I need to calculate the phylogenetic signal of more than 100 variables and store the results 'K stats' and 'p-value' to create a dataframe where I have 3 columns specifying variable names, K-stats, and p-value. I know how to do it for 1 variable but I just don't want to repeat that process 100 times. Also, I think a loop could be a more efficient way to do it avoiding problems.
So this is how I think it should go, I just don't know how to implement it. First, some dummy data:
require(geiger)
require(phytools)
tree<-sim.bdtree(b=0.1,d=0,stop="taxa",n=50,extinct=FALSE)
trait<-matrix(rTraitCont(compute.brlen(tree,power=5),model="BM"),50,10)
trait <- as.data.frame(trait)
rownames(trait)<-tree$tip.label
# This is how it is done for 1 variable at the time:
trait.1 <- setNames(trait$V1, rownames(trait))
trait.1.test <- phylosig(tree, trait.1, method = 'K', test = T)
trait.1.test$K
trait.1.test$P
Then I think that it should be a for loop with this structure:
# list1 <- list()
# List.Of.Kvalues <- list()
# List.Of.Pvalues <- list()
#For loop {
# First I need a list that containes each column with the tree tip names or row names of the original data frame (this two are equal)
# list1 <- list(setName(trait[col1], rownames(trait)))
#Second I will use each list inside list1 to calculate the phylogenetic signal and stored the K value and another with p-values
# List.Of.Kvalues <- phylosig(tree, list1[], method = K, test = T)$K
# List.Of.Pvalues <- phylosig(tree, list1[], method = K, test = T)$P
# }
#Finally create the dataframe
# df <- rbind(colnames(trait),List.Of.Kvalues, List.Of.Pvalues)
My knowledge of how to preform loops is very basic, I hope somebody can help me understand how to build this kind of loops. Thank you!!
Using for
loops :
library(geiger)
library(phytools)
#Initializtion part
tree<-sim.bdtree(b=0.1,d=0,stop="taxa",n=50,extinct=FALSE)
trait<-matrix(rTraitCont(compute.brlen(tree,power=5),model="BM"),50,10)

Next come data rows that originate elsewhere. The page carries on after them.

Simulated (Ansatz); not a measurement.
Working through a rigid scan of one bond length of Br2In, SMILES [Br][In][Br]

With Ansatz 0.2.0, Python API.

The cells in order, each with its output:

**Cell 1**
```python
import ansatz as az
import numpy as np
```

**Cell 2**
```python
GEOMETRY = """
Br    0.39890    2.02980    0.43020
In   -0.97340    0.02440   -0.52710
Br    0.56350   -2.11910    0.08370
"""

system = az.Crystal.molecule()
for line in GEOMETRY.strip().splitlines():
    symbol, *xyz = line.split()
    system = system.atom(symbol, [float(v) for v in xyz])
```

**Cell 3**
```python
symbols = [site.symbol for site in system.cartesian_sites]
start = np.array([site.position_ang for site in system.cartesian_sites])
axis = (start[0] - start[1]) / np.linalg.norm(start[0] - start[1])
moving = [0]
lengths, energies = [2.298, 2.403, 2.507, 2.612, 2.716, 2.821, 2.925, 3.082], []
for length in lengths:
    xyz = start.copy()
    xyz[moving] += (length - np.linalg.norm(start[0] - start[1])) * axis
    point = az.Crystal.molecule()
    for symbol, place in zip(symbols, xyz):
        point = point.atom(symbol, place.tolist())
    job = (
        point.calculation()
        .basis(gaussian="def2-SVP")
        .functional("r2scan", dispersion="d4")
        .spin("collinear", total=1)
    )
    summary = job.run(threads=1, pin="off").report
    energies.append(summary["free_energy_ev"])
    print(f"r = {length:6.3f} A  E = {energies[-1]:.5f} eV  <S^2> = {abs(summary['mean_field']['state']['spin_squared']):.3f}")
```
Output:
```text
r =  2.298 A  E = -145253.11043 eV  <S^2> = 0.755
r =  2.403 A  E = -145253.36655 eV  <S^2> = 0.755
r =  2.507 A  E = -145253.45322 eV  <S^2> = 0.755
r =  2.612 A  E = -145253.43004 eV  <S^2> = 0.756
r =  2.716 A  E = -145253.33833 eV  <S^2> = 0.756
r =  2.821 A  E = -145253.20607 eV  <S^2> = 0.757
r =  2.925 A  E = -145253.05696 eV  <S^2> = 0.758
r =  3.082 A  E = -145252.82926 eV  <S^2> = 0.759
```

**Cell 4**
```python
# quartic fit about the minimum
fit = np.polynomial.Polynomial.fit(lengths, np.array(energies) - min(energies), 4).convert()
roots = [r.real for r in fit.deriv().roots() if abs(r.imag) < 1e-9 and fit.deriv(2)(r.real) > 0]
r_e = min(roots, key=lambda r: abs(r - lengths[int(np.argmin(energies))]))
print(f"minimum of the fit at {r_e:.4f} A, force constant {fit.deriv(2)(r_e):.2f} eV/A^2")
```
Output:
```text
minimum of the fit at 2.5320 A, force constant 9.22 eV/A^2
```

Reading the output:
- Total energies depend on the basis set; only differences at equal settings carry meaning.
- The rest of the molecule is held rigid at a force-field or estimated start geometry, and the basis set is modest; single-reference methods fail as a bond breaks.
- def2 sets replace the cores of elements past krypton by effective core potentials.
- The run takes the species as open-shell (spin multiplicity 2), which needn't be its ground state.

trait <- as.data.frame(trait)
rownames(trait)<-tree$tip.label
n <- ncol(trait)
Kvalues <- numeric(n)
Pvalues <- numeric(n)
#Loop over each column and get K and p values
for(i in seq_len(n)) {
trait.1 <- setNames(trait[[i]], rownames(trait))
trait.1.test <- phylosig(tree, trait.1, method = 'K', test = T)
Kvalues[i] <- trait.1.test$K
Pvalues[i] <- trait.1.test$P
}
Create a dataframe combining all values
out <- data.frame(colname = names(trait), K = Kvalues, P = Pvalues)